EAST BRUNSWICK – In a bid to create a place of fellowship for people with and without special needs, Disability Allies has opened its first Young Adult Community Inclusion Center in the Village Green shopping center, which is located at 415 Route 18, East Brunswick.
Disability Allies Inc. was founded in 2015 and is a nonprofit organization based in East Brunswick. Its primary objective is to bring together people with and without disabilities through team building, social activities and job skills development. Members build relationships and capitalize on the confidence that has been developed, according to Ross Yellin, the organization’s founder.
More than 250 people attended the inclusion center’s grand opening on April 28. Among the guests were Middlesex County Freeholder Deputy Director Charles Tomaro and Freeholder Shanti Narra.
Yellin, an East Brunswick native, said he always believed there needed to be a place where people with disabilities could go once they left the public school system.
“People who have disabilities, traditionally those who age out of the school system who are now turning 21 and getting older, they don’t have a place to go. They are either stuck at home playing video games, sitting around, and not doing much with their lives,” Yellin said.

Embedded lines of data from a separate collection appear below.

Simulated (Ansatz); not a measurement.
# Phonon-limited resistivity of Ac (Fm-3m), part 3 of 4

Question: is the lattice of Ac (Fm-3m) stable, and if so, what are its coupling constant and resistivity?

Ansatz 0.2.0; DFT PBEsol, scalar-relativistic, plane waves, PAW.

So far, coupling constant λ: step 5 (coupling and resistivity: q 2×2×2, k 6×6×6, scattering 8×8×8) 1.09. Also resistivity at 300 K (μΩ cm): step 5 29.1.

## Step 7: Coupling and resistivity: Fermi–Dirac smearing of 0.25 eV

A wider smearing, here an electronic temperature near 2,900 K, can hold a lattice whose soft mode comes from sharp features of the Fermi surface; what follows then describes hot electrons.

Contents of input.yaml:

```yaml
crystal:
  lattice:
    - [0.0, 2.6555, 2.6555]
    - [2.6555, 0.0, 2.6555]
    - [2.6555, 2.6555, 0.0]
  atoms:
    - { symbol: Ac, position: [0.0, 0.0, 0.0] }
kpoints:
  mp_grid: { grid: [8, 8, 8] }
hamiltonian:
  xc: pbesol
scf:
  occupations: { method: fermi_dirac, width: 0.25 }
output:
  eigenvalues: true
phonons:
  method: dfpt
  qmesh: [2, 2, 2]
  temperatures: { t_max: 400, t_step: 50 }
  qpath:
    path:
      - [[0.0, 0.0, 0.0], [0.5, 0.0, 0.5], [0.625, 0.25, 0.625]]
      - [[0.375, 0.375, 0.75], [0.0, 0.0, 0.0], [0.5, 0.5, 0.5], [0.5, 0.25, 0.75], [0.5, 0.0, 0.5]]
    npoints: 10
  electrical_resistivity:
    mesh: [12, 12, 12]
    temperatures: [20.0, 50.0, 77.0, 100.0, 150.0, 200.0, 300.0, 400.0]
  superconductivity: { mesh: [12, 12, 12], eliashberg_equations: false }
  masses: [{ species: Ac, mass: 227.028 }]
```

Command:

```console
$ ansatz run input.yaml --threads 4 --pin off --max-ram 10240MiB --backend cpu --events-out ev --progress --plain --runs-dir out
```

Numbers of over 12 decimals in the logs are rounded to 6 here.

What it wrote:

Mayor Brad Cohen said East Brunswick has worked with students while they are in the school district, but he said the inclusion center is something new.
“This is the first real opportunity for them to have a social life, to have an opportunity to continue [using] the skills they learned and maybe to find some productive work. I think the thing I like the most about [the center] is that it continues with the theme we started with the schools, which is keeping kids in the district, because you want them to interact with the community,” Cohen said.
“This is a community center, so we are looking to not only bring in kids who have disabilities, but the rest of the community. We want them to continue to interact. It does not stop when they turn 21,” the mayor said.
The inclusion center will feature workshops in science, technology, engineering and mathematics (STEM), as well as art and social and relationship management, according to Yellin. The facility has a recreation area, a music room and a tech/cooking area.
Disability Allies offers one-on-one pre-vocational and community based support by pairing direct support professionals (DSP) with consumers, he said.
“We have a lot of different activities that are going to be here. We are going to have a theater program, a music program, a technology program, creative writing, creative expression, arts and crafts [and] all kinds of other great things … that people with or without disabilities can come and participate in,” Yellin said.
DSPs will provide assistance with activities such as meal preparation and planning. DSPs will also offer assistance by helping individuals find a job. The organization provides job coaches for individuals who have special needs as they seek employment, according to Yellin.
Individuals who have special needs “need a place to go to [and] to be brought to. They don’t have the necessary skillsets to go out there on their own … so that is the reason for creating the center,” he said.
The inclusion center will be open every Saturday from 9 a.m. to 2 p.m. and from 2:30-7:30 p.m.
Yellin said he has been dealing with Tourette syndrome and obsessive compulsive disorder his entire life.
“I can feel [and] I can understand … people with disabilities, no matter what their challenges. I may not have the same challenges other people have, but I can relate to them because we are all going through the same universal struggle,” he said. “We are all trying to fit into society, we are all trying to be accepted for who we are. I know how that feels and people need to be accepted for who they are. People need a friend.”
Dances, barbecues, talent shows and karaoke nights may be planned. Activities at the facility will include table tennis, air hockey, foosball and video games.
“The one thing I can say is the biggest disability someone has is not having a friend or not having someone who is there for them. When you don’t have a friend and you don’t have a sense of support, what is there to life? … They need a place where they can go to raise their support, to raise their moral support and to raise the quality of their life,” Yellin said.
“East Brunswick is a diverse town with a sense of inclusion, tolerance, acceptance and belonging for families. Disability Allies wanted to work with a municipality to further build on these qualities so all people can integrate socially, emotionally and in the work environments,” he said. “We aspire for the East Brunswick community to gain understanding and become informed and united in the diverse community we live in.”